The Story
Why it exists.
The beginning
Pierre Bourdon created Good Life Women for Davidoff in 1999, working within a house built on accessible luxury and the belief that quality shouldn't require pretension. The name is the brief: not the grand life, not the aspirational life, just the good one. Fig as a primary note was an unusual choice for Davidoff's catalog, which skewed masculine and aquatic. But Bourdon made it work, threading fig through the entire composition rather than using it as a fleeting top note. The result was a feminine fragrance that didn't perform femininity, it simply inhabited it.

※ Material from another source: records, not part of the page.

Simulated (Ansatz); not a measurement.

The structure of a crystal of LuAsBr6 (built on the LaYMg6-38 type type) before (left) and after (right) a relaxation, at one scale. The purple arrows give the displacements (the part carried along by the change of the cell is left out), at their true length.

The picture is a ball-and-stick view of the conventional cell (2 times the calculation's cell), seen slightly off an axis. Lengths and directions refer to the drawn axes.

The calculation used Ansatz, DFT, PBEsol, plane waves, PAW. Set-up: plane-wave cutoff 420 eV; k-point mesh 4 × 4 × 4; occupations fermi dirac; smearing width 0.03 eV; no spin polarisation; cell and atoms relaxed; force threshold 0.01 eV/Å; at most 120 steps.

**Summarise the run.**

The most interesting structural choice in Good Life Women is fig appearing twice in the pyramid, top and heart, serving two different functions. In the opening, fig is bright, green, almost vegetable. In the heart, it's rounder, sweeter, lactonic. This creates continuity: the fragrance doesn't dramatically shift from one phase to the next. It evolves. The supporting notes, jasmine, ylang-ylang, magnolia, amplify the sweetness. Orris root adds a powdery violet quality. Sandalwood, amber, black pepper, and vetiver in the base keep everything grounded. The real achievement is the balance. No note dominates. The fig doesn't become cloying, the florals don't overwhelm, the woods don't go heavy.
The evolution
Good Life Women opens with fig leading, bright, green, slightly lactonic. The rose and jasmine arrive quickly, softening the fig rather than competing with it. This is not a dramatic opening. It arrives like someone walking into a room they know well. Twenty to thirty minutes in, the heart develops. Fig becomes sweeter, riper. Ylang-ylang and magnolia bloom, bringing creamy tropical warmth. The orris root adds powdery violet, almost like the scent of crushed petals on warm skin. The sillage is moderate at this point. Close enough to notice, far enough to ignore. This is a fragrance for living, not for entrances. The drydown is where Bourdon's skill shows. Sandalwood and amber create a warm, woody base, the kind that stays close to skin without projecting aggressively. Vetiver adds earthiness. Black pepper provides just enough spiced warmth to keep things interesting without becoming sharp. Fig lingers throughout, but now it's fig skin, dried fruit, the memory of sweetness rather than the sweetness itself.
Cultural impact
Good Life Women arrived in 1999, a period when feminine fragrances tended toward either aquatic freshness or heavy orientalism. The fig and ylang-ylang combination was unusual, creamy and distinctive without the aggressive sweetness of its contemporaries. It never became iconic, which suited it. Some fragrances are meant to be discovered rather than known. For those who find it now, often through the winding paths of discontinued-fragrance searches, it offers a window into how Davidoff approached women's scent with the same thoughtfulness it brought to the men's line. Warmth without weight. Presence without announcement. The good life, bottled for those who don't need to perform it.